Key figures

Swiss wine production is spread across the six wine regions








German-speaking Switzerland






Three Lakes

Six regions, six identities

The 26 cantons and 62 wine AOCs have been grouped into six wine regions. Each of the six regions has a specific identity defined by its landscape, its geology and its specific climate.

At the heart of the Alps, Valais is home to almost one-third of Swiss vineyards. The canton of Vaud extends from Lake Geneva to Lake Neuchatel where there are six AOCs and two AOC Grand Crus. German-speaking Switzerland is made up of sixteen cantons where Pinot Noir and Müller-Thurgau largely dominate. The canton of Geneva is where the Jura and the Alps meet; it is the 3rd wine production area in Switzerland, between town and countryside. Ticino is on the southern side of the Alps facing Italy; more than 80% of the vineyard surface area is Merlot. The Three Lakes are divided into three distinct entities: Neuchatel, Lake Biel and Fribourg-Vully. 
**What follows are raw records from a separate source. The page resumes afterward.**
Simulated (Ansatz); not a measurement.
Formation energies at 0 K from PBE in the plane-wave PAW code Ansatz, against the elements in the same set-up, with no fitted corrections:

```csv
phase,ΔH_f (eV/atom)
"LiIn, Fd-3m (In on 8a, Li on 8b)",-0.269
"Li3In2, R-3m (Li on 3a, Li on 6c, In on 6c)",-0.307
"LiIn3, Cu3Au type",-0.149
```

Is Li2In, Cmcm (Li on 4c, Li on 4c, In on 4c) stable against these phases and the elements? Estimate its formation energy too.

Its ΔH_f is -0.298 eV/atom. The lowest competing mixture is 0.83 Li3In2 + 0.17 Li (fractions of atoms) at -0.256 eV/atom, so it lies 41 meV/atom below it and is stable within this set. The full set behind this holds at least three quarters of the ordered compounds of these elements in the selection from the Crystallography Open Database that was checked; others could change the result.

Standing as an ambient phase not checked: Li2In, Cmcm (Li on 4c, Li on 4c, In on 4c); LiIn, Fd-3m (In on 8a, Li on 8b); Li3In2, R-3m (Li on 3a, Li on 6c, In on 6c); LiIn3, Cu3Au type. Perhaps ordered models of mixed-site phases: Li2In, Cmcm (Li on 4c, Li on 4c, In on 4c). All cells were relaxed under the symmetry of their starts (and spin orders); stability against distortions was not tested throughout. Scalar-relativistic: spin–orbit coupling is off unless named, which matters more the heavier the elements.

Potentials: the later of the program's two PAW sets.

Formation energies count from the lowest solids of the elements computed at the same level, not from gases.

Native and typical grape varieties

In Switzerland, there are nearly 252 cultivated grape varieties. However only 90 are listed by the Federal Statistical Office (FSO).

The four most cultivated grape varieties are Pinot Noir, Chasselas, Gamay and Merlot; they represent 66% of vines grown.

The native grapes that make up the wealth, and contribute to the identity, of Swiss wines represent 36% of the total. They include Chasselas, 27%, as well as Gamaret, Garanoir, Arvine, Amigne and many others which represent 9% of these grapes.

Traditional and "international" grape varieties such as Chardonnay, Sauvignon and Syrah allow Swiss producers to demonstrate the quality of the terroir and their know-how in international comparisons.


Today, Switzerland has 14,696 hectares worked by more than 2,500 wine producers who make 100 million litres of wine per year.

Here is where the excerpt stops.